Intel Teases Impending Release Of Xe-HPG DG2 Gaming GPU For Enthusiasts
At long last, Intel appears to be on the cusp of launching its first modern discrete graphics card for gaming based on its Xe architecture. In preparation for the launch, which Intel recently said is "right around the corner," the company is inviting 'Official Odssey Card' holders to register within Intel's Developer Zone website to score some free swag (a t-shirt and perhaps some other stuff).
I'm not an Odyssey card holder (aw nuts!), but from what I can tell, those cards were given out to attendees of different events, to be redeemed later. That day has come. The card itself is not the interesting part, though—it's the confirmation from Intel that its Xe-HPG graphics solution for gaming and enthusiasts is nearing release.
"Thank you for joining Intel on this Odyssey. We are soon heading toward a milestone moment, the pending release of the Xe-HPG microarchitecture from Intel," the company writes on a card redemption page.
"Some of you received an Odyssey card and were the first to engage with Intel on this journey. Now is the time to redeem this card, which is one in many steps we hope to formally take forward with you. We have a few required fields here to confirm you have received a card from us. As well if you agree to provide additional information, it will help us follow and recognize you for your commitment with Intel," the company continues.
Intel is pretty clear that its Xe-HPG graphics launch is imminent, but lest anyone need further evidence, they only need to turn to yesterday's Sapphire Rapids announcement. One of the slides in the accompanying presentation deck points Intel's DG2 card as now sampling to customers. Have a look...
Click to Enlarge (Source: Intel)
There are four main tiers for Intel's Xe graphics graphics, including Xe-LP, Xe-HPG, Xe-HP, and Xe-HPC. They are all interesting in their own right, but for gamers, the Xe-HPG is the big attention-grabber. It will manifest in Intel's upcoming DG2 graphics chips, and hopefully bring some additional competition to AMD and NVIDIA.

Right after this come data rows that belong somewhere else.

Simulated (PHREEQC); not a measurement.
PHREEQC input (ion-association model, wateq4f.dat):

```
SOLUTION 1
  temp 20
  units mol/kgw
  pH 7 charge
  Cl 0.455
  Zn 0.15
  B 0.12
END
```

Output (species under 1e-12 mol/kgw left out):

Recent rumors hint that Intel might focus on laptops first, with systems shipping with Intel CPUs and GPUs, followed sometime later by discrete DG2 graphics cards for desktop PCs. That roll out strategy has not been confirmed, though.
There will be different versions of DG2 as well. Intel documents suggest there will be at least five SKUs with between 96 and 512 execution units (768 to 4,096 shading units), and between 4GB and 16GB of GDDR6 memory tied to different bus widths (up to 256-bit).
As to performance, we obviously won't know how things shake out until DG2 actually arrives. However, leaks and rumors indicate that Intel's top-end DG2 solution will be roughly on par with NVIDIA's GeForce RTX 3070 Ti.
That would be an impressive feat for a brand new product, and Intel's first discrete GPU since Larrabee over a decade ago. Actual availability and pricing are other factors to consider, but if Intel can achieve that kind of performance right off the bat, it bodes well for the company, as well as gamers and enthusiasts.